With an adjustable pushrod, achieving the ideal .100" of lifter plunger preload is very straightforward. The basic procedure is to install them as normal with the engine at or near compression TDC, install the rocker box,
and then extend the pushrod length using the adjuster to preload the lifter plunger .100". This will normally be either 3 or 4 turns longer from the point where all of the slack is taken up, depending on the
thread pitch of the pushrod adjusters (3 turns for Sledge Hammer adjustable pushrods). Presto, your lifter plungers are preloaded the correct amount.
But if you want the benefits and cost savings that come with non-adjustable pushrods, it's not quite so simple. You have to determine what pushrod length your motor needs. There are at least 3 methods to do this:
Method #1: Add up all the changes. This is the simplest and most frequently used way to determine your needed pushrod length. Say for example that you started with a stock motor, decked your heads
.020", your valve job added .020" of stem protrusion, and you used a head gasket that's .020" shorter than stock. What should your pushrod length be?
In this case, we can simply add the .020" of head decking to the .020" of thinner gaskets, to get .040" total we lowered the rocker arms. The stem protrusion change is a little trickier, though. You can see
in the drawing that a taller stem protrusion will rotate the rocker back and require a shorter pushrod, but how much? The answer is a function of the rocker arm ratio, which is 1.625 for stock HD rocker arms.
Simply divide the .020" of additional stem protrusion by the 1.625 rocker ratio, which gives you .012". Add this to the .040" sum of the head decking and thinner gaskets to get .052".
What this simple calculation tells you is that if you get pushrods that are .052" shorter than stock, your lifter plunger preload will come out the same as it was before the changes. For most applications,
that will work just fine, and in fact HAMMER PERFORMANCE stocks pushrods that are .050" shorter than stock that would work just dandy. It does not, however, tell you what the preload would actually be. For that
information, we have to move on to:
Method #2: Measure at the rocker box how much the lifter will get preloaded. Here's another very simple way to get a pretty good idea of your lifter plunger preload.
Simply put your pushrods in place (remember, the longer one goes on the exhaust), set the gasket and rocker box on top, and start the four big screws only. Finger tighten the left (spark plug) side, while making
sure the right side is resting with the upper pushrod ends sitting in the cups on the rocker arms.

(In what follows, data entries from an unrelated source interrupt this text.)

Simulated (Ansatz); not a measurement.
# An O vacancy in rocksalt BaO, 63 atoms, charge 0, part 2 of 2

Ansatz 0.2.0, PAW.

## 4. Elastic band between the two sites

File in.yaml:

Now take a simple caliper and measure how much gap you have between the rocker box and the rocker box gasket, as shown in the photo. This won't be an exact answer, but it'll be pretty close. Remember,
you'd like to see the plunger preloaded about .100, but anywhere between .050" and .150" should work. Order pushrod lengths that are longer or shorter than your stock pushrods by the amount it takes to achieve
.100" of lifter plunger preload. If you don't have a caliper to measure your stock pushrod lengths, the information is available in most factory service manuals.
Method #3: Use adjustable pushrods to make the measurement. This is the most accurate of the three methods, but it also requires that you own at least two adjustable pushrods as well as a 12 inch
caliper. Simply adjust the pushrods to their full collapsed lengths and install as normal, sans pushrod tubes. Tighten down the rocker box and then adjust the pushrods by finger only until all of the slack is taken
up. Make sure of course that you do this with the engine properly positioned at or near TDC on compression (not overlap TDC!), and that the upper end of each pushrod is sitting in the pocket on the rocker arm. No need to tighten the lock nuts.
Now remove the rocker box, remove the pushrods, and measure the pushrod lengths with a caliper. Order non-adjustable pushrods of this length plus an additional .100" to preload the lifter plunger.
This method also has the advantage of giving you an exact number for each pushrod. You can literally order 4 different pushrod lengths and know that each is a precise fit for it's location, giving
the desired amount of lifter plunger preload.
Pushrod Length with Solid Lifters
Solid lifters are popular among racers for the simple reason that they offer the best valvetrain control at high rpm, without concern for lifter fill or bleed rates or pump-up effects. The downside
to a solid lifter however is that valve lash, or running clearance must be precisely adjusted and frequently readjusted. This essentially requires an adjustable valvetrain, and for a Harley that
essentially means an adjustable pushrod.
So why couldn't a person determine the ideal pushrod length using a method such as #3 above, where an adjustable was used to determine the length and a non-adjustable of that length was then put
into the motor? Well, for one thing, the rocker box on a Harley has no alignment method, and every time you install one it ends up in a slightly different place. So your ideal pushrod length isn't going
to be the same each time you put it together, at least not to the precision level you need. For another thing, the ideal pushrod length changes with wear on the valvetrain components as well as on the
valves and seats. A little bit of recession at the valve/seat interface will tighten the lash up. This is why frequent readjustments are needed when using solid lifters. So unless you want to be swapping
the pushrods every time the motor is due for a valve lash adjustment, adjustable pushrods are mandatory. In reality, it's the only reasonable way to do it.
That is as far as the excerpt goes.